Simon Whitfield made history in his Olympic debut at Sydney 2000 where he unexpectedly became the first ever Olympic champion in men’s triathlon. An outstanding runner, Whitfield moved himself from the middle of the field after the swimming and cycling legs to the top step of the podium. He used his sprint speed to catch and pass the leader, German Stephan Vuckovic, less than 300 metres from the finish line before pulling away for the victory.
After an 11th place finish at Athens 2004, Whitfield and his team decided he needed a new strategy at Beijing 2008. Teammate Colin Jenkins willingly took up the role of domestique, which was a tactic borrowed from road cycling. Jenkins’ job was to get out of the water at the front of the pack and keep the leaders close during the cycling leg, chasing down and reeling in anyone who attempted to break away. That set the stage for Whitfield to shine during the 10-kilometre run. Fourth heading into the final lap, Whitfield picked up his pace for another sprint to the finish line, coming away with the silver medal. He
For his fourth Olympic Games at London 2012, Whitfield was selected as Team Canada’s flag bearer for the Opening Ceremony. But he was unable to finish his last Olympic race when he crashed his bike going over a speed bump and suffered a small break to his collarbone. The two-time Olympic medallist announced his retirement in October 2013.

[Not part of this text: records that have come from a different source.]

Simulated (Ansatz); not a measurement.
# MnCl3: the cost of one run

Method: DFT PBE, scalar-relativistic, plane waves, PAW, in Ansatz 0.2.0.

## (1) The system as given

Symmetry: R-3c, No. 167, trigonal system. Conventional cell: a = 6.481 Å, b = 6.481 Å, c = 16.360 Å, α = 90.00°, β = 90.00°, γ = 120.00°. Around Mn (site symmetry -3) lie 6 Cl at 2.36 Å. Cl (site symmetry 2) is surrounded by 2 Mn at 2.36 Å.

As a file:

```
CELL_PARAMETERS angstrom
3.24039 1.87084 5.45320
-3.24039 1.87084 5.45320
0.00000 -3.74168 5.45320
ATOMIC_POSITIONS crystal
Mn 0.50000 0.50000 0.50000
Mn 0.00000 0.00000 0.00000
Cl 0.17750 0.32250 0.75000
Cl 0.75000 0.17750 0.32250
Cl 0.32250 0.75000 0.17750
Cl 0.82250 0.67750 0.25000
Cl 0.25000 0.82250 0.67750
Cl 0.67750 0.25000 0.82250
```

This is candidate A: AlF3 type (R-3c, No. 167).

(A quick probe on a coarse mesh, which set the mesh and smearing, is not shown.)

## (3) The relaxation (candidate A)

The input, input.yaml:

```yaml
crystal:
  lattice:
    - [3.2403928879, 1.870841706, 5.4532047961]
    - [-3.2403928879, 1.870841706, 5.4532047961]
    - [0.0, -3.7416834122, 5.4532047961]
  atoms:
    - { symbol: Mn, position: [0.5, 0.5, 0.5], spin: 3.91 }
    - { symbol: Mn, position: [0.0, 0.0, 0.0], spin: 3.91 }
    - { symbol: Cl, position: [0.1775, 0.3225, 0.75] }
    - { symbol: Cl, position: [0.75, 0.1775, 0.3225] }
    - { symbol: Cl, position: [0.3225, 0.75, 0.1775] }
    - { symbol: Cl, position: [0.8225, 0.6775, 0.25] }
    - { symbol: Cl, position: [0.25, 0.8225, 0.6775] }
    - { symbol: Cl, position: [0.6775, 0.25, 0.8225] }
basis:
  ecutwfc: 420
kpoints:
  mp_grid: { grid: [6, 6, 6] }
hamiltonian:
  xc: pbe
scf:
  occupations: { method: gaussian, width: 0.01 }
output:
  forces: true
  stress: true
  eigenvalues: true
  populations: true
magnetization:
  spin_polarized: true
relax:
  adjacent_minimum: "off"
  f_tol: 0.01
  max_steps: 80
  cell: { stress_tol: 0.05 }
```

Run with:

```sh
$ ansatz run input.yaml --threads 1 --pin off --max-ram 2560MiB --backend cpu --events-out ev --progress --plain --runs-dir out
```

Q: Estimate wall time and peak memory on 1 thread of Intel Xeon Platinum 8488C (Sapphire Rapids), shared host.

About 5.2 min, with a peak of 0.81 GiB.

Whitfield’s success at multi-sport games also includes the bronze medal won at the 1999 Pan American Games in Winnipeg as well as the first ever gold medal awarded in triathlon at the Commonwealth Games in 2002.
During his 16 years as an elite international competitor, Whitfield earned 14 ITU World Cup victories and was a 12-time national champion. He received Honourary Doctor of Laws degrees from the University of Guelph and the University of Victoria. Whitfield was inducted the ITU Hall of Fame and Canada’s Sports Hall of Fame in 2017.